Twitter's raison d'être is allowing folks with millions of follows to see their posts in near real time, then monetize it with ads. That means analytics, billing, and more. From pretty basic requirements you can create a huge amount of work, especially when you're managing your own infrastructure.



I'm not saying that it's easy, just that most work could be done by much fewer people. I'm not talking out of my ass, I have been working on scalable systems for more than a decade.

I'm reminded of when, out of sheer curiosity, I once skimmed the proof for Fermat's last theorem by Andrew Willes. It was a monstrous work of which I could understand very little, but that clearly couldn't have been made by a team of a hundred mathematicians working together.

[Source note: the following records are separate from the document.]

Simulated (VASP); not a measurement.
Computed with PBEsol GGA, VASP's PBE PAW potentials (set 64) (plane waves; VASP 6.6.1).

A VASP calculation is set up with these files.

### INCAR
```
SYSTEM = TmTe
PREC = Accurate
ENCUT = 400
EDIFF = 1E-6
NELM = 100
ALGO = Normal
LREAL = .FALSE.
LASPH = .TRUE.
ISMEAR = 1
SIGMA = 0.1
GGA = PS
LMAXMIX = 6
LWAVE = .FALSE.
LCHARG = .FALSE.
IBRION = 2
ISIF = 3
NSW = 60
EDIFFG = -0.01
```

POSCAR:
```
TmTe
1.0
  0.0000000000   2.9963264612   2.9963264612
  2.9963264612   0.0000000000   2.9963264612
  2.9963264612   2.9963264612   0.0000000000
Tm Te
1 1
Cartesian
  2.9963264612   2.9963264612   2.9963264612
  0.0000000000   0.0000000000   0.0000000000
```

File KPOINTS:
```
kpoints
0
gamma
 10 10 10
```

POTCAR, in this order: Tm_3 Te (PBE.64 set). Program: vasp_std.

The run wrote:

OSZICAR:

It's not that it isn't possible for a single person to do a monstrous amount of work, but that it takes an organization to do a breadth of things and maintain it over time.

I also don't disagree that some problems are self-inflicted. Large organizations breed large organization problems. But large organizations usually grow from seemingly simple requirements and compliance efforts.

My team certainly got a lot more done before we required tons of process, safety checks, data storage requirements, etc., where we now spend a non-trivial amount of HC as overhead and avoid building other things entirely.

> I'm not talking out of my ass, I have been working on scalable systems for more than a decade.

Ditto, friend. I currently work in an organization that builds a billion user product with far fewer than Twitter does. However, we also depend on a battalion of internal services, and other shared resources (HR, recruiting, PR, finance, ...). Twitter maintains their own datacenters, are among the few users of Aurora and Mesos at this point, and purpose-builds a lot of their infra for requirements we probably don't have a great grasp on.

Twitter, like many products, is like an iceberg: the majority of the complexity is underneath.


Well, I think we're pretty much on the same page regarding where the complexity comes from.

For Twitter though I'm thinking though that they should have put a lot more effort in simplifying the systems/processes/data they store. This might even mean pushing to remove some business requirements that a PM might have introduced just for a promotion to reduce software complexity.

If you don't reward people for refactoring and removing complexity, I don't think you can just blame it all on organic growth.